The Importance of Maintaining Good Corporate Records

There are many situations when a business will need to prove its books and records are in proper order.  These include government agency audits, inspections and investigations; financing transactions such as loan, grants and investors; and corporate due diligence involved with mergers, separations, sales and joint ventures.
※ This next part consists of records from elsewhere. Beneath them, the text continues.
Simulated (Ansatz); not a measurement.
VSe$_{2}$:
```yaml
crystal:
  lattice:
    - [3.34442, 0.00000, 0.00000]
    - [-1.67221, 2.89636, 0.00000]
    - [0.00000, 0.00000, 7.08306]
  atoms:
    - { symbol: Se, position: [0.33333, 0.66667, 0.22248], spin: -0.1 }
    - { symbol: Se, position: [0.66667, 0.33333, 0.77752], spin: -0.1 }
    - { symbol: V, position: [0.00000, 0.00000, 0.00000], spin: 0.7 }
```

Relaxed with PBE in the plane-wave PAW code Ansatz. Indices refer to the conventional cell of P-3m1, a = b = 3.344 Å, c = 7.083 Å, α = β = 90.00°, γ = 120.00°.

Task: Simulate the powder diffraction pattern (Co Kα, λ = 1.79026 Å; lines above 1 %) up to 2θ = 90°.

Here is a list of documents you should keep in one location (usually at your place of business) for access on demand by various agency officials:

  • Certificate/Articles of Incorporation or Organization and filing receipts (certified copy as filed with the relevant Secretary of State), including all filed amendments
  • Bylaws and all amendments
  • “Foreign” Filings (registrations to do business in states other than the state of incorporation)
  • Organizational consents and organizational meeting minutes by the incorporator and initial stockholders and directors that, among other things, appoint initial Board members, adopt the Bylaws, appoint initial officers and authorize any other actions that require formal approval such as issuance of shares to founders
  • Founder Vesting Agreement, voting agreements, shareholder agreements, operating agreements, and any other agreements among owners, voters or key employees
  • Copies of minutes from all Board meetings and stockholder (member) meetings
  • Copies of all Board and stockholder resolutions, adopted either at meetings or by written consents
  • Stock Ledger and Option Ledger listing status and ownership of all shares and options
  • Copies of all issued stock certificates (member unit certificates)
  • IP Assignments (trademark, copyright and patent)
  • Evidence of IP filings/registrations (for any trademarks, copyrights, patents and domain names)
  • All contracts, leases and amendments, including NDAs, non-compete agreements, employment agreements and contractor agreements (fully signed and complete copies)
  • Option or equity incentive grant documentation (including Board approvals)
  • Financial statements, tax records and documents related to value of the company
  • Annual or biennial reports or statements of information filed with the state and any other government agency
  • Appraisals of stock value or key asset/property values
  • Deeds or title documents to important business assets
  • Permits and licenses for operating

Failure to maintain your corporate books and records can render you personally liable

The equitable theory of veil piercing, intended to serve as a rectifying mechanism against certain fraud, dishonesty or wrongdoing, is of particular import in the case where the corporate entity has no assets to pay a judgment but the principals do have assets to pay the legal damages awarded by a court. This was recently used by Burberry is its effort to stop a counterfeiter and recover $2.5 million in damages.. Burberry Limited and Burberry USA v. RTC Fashion Inc., d/b/a Designers Imports t/a Fashion58.Com and Asher Horowitz (Index No. 110615/14) (N.Y. Sup. Ct. 2014).

Burberry, believing that an affiliate of the judgment debtor intended to frustrate Burberry’s efforts to collect the $2.5 million judgment against Designers Imports and to ensure that Horowitz maintained continuity in the marketplace, commenced an action in the New York State Supreme Court against both the affiliate RTC Fashion and principal Horowitz. In the state court action, Burberry sought to pierce Designers Imports’ corporate veil in order to hold Horowitz personally liable for the judgment entered in the federal action. Under New York state law, and it is well established in New York that piercing the corporate veil generally “requires a showing that the individual defendants (1) exercised complete dominion and control over the corporation, and (2) used such dominion and control to commit a fraud or wrong against the plaintiff which resulted in injury.” Courts in New York have considered the following factors in determining whether the two-part showing has been met and the corporate veil may be pierced: (i) failure to adhere to corporate formalities; (ii) inadequate capitalization; (iii) commingling of assets; and (iv) use of corporate funds for personal use.

The following facts were important to piercing the corporate veil (there were other facts considered by the court): The principal was the sole shareholder, officer and director of both companies; (2) the corporate entity had no by-laws, no stock transfer ledger, no minutes of its shareholders meetings, and no minutes of its board of directors meetings; (3) the principal’s only meetings were with his accountant on a yearly basis for the purpose of preparing his tax returns; (4) the principal comingled funds by paying personal expenses with company money for his personal use.

The take-away is that is important to properly keep corporate books and records. Don’t forget to do your annual meeting minutes and properly document other major corporate transactions. Failure to do so may result in personal liability and not receiving the protections of the corporate entity.